A silent countdown to career self-destruction
The rat race. The nine-to-five. We’re going to work, working towards higher goals, hoping to climb the corporate ladder, make that next sales goal, or grow our personal business. Maybe you’re playing golf when you’re not a golfer. Maybe you’re working into the wee hours of the morning in order to see a project to completion. Or maybe you’re doing an obscene number of Starbucks runs hoping to make an impression on the boss. While these things may give your career a boost be sure to do a self assessment to be sure you’re not on a silent countdown to career self-destruction.
Looking at your neighbor’s grass
OK, that sounds naughtier than it should…but in reality you shouldn’t be comparing your situation to your coworkers, friends, and peers. It’s one thing to be aware of opportunities and have your finger on the pulse of the industry you work in, to constantly compare yourself to others is detrimental.
Sometimes the grass is greener on the other side because that’s where all the manure is being dumped.
Focus on the reality of your current situation. Are you working to your potential? Look to your coworkers for new skill sets, make your goals known to your superiors, and get your deliverables done. The grass is greener where you water it.
Not truly working a job
Showing up to work shouldn’t be considered the hardest part of your day. Work is called work for a reason – which doesn’t mean it can’t be enjoyable.
Be sure you’re putting in the effort that is needed to accomplish the responsibilities of your job.
Showing up to the office and spending more time by the coffee maker than on tasks gets you nowhere and noticed by no one.
Flaking on responsibilities
This is different than simply not working, as discussed above. In fact, frequent “flakers” actually are quite busy.
Flakers often have a lot on their plate but have a hard time saying no and/or managing their time.

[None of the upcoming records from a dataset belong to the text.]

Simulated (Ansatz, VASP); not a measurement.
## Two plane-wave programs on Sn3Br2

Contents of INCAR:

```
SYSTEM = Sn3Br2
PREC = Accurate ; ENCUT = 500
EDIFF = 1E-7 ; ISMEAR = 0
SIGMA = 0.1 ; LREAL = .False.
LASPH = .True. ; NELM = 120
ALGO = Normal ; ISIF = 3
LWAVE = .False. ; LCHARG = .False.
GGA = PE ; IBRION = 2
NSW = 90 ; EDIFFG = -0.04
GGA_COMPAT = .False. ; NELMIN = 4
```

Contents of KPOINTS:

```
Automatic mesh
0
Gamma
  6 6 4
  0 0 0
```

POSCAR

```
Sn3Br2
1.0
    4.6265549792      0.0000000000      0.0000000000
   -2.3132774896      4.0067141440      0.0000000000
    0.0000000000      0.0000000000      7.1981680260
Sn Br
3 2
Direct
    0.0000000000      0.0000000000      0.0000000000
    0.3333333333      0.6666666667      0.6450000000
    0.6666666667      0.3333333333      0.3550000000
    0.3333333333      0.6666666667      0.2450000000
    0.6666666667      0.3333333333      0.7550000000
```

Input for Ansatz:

Overcommitting happens easily, so having a well-maintained calendar and gauge on your current workload is a must. Don’t be afraid to say no when you truly can’t meet a deadline or make a meeting. Being upfront about conflicts is always better than over-committing and underachieving.
If you can go to work, look around, and see a lot of people who could do your job and do it well, you have a problem.
In times of budget crunches and restructuring, being replaceable will cost you your job.
Make sure that your skill sets stay sharp, you’re fulfilling the duties of your position and you’re continuously self-evaluating what you bring to the table.